Canadian Bank Regulator Sees Mortgage Defaults Rising, 1 In 7 Of Concern

Canadian Bank Regulator Sees Mortgage Defaults Rising, 1 In 7 Of Concern

Canada was warned its mortgage credit addiction is turning into a risk for its economy. Now the call is coming from inside the house. Well, for the house… maybe. The Office of the Superintendent of Financial Institution (OSFI) released its Annual Risk Outlook (ARO) for 2024/2025, outlining its big 4 concerns, which will set its regulatory priorities. The number one concern is mortgage credit defaults, which they expect to climb in the coming years as mortgage rates renew at non-stimulus levels. 


Canada To See 76% of Mortgages Renew By 2026, 1 In 7 Of Concern


There’s been a lot of discussion on rate renewals and that’s a big concern at OSFI. They estimate 76% of mortgage debt is up for renewal by the end of 2026, as of February 2024. They warn the impact will be highest for those with significant debt, especially those who renewed at record low rates between 2020 to 2022.  


The bank regulator believes variable rate mortgages with fixed payments (VRMFP) are of a “specific concern.” These are mortgages where the payment is the same for the period, but the amount applied to principal varies with changing rates. When rates went from record low stimulus levels to the highest in nearly two decades, the interest costs essentially wiped out any payment applied to the principal. As a result, many of these loans experienced negative amortization—rather than paying off the house, the term extended as the debt increased. 

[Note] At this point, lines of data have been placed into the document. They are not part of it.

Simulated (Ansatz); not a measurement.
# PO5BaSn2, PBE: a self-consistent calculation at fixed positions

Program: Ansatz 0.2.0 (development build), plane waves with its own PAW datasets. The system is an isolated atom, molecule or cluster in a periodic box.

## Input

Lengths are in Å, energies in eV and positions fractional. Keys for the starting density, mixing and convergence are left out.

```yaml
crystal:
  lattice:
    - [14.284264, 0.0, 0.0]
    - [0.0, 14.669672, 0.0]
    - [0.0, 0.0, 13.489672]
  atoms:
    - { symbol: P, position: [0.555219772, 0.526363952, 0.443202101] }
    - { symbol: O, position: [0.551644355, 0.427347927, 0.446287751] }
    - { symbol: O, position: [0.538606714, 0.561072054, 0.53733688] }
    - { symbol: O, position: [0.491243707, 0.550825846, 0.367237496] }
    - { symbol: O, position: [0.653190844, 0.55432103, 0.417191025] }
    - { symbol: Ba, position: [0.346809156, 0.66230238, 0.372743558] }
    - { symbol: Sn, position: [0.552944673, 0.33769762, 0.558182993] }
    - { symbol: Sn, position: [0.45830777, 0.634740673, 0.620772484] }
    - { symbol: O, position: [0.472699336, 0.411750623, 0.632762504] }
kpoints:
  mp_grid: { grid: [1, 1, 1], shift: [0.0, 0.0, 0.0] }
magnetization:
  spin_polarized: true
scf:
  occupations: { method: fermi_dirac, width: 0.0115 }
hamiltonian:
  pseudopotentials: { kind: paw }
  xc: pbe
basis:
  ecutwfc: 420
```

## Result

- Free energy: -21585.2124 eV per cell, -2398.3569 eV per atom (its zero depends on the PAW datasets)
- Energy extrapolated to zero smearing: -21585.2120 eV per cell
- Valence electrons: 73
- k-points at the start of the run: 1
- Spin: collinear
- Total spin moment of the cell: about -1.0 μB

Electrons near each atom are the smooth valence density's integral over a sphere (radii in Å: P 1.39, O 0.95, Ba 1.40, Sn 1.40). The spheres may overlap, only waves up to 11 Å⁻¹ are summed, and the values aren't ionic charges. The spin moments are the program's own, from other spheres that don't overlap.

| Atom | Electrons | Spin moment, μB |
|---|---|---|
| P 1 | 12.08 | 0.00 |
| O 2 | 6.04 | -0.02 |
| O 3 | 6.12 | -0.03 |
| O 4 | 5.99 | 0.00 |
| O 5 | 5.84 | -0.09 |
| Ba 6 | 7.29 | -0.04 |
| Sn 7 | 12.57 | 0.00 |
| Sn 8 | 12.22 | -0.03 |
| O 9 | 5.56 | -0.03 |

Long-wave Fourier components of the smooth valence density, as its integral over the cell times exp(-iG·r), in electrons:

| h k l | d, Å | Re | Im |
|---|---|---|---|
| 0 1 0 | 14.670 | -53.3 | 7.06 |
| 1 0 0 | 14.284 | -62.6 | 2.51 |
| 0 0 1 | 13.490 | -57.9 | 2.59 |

Sound like a dumb idea? It didn’t seem that way for a lot of Canadians, who expected rate cuts sooner. OSFI estimates roughly 1 in 7 (15%) of mortgage debt is exposed to these terms. 


Canadian Mortgage Delinquencies Expected To Rise 


Lenders have two major red flags when they’re assessing risk—size of debt and length carried. With mortgage lenders seeing both of those changes, it’s not surprising there’s a regulatory concern. 


“We expect payment increases to lead to a higher incidence of residential mortgage loans falling into arrears or defaults,” reads the risk report.  


Signs of payment stress have already been observed for those with non-performing loans. OSFI didn’t specifically share any numbers, but we’ve pulled the data from credit agencies that show a sudden “normalization” of delinquency rates after a record low. Even in supposedly hot markets like Toronto, where the delinquency rate has climbed a whopping 71% higher. 


On the upside, OSFI has been one of the few regulators that have been on point with mitigating risk before it becomes a concern for the public. While higher payments might be painful, stress testing helps to ensure they can be made. 


In addition, the agency has also reiterated expectations to lenders, expecting them to engage in proactive default mitigation, tighten lending standards, and set aside more capital for risk related events. 


Still, regulation can only go so far with such substantial loans. The risk of borrowers facing job loss and being unable to continue to make payments still exists. Though unless they bought recently, they likely have substantial equity to cushion any downturn.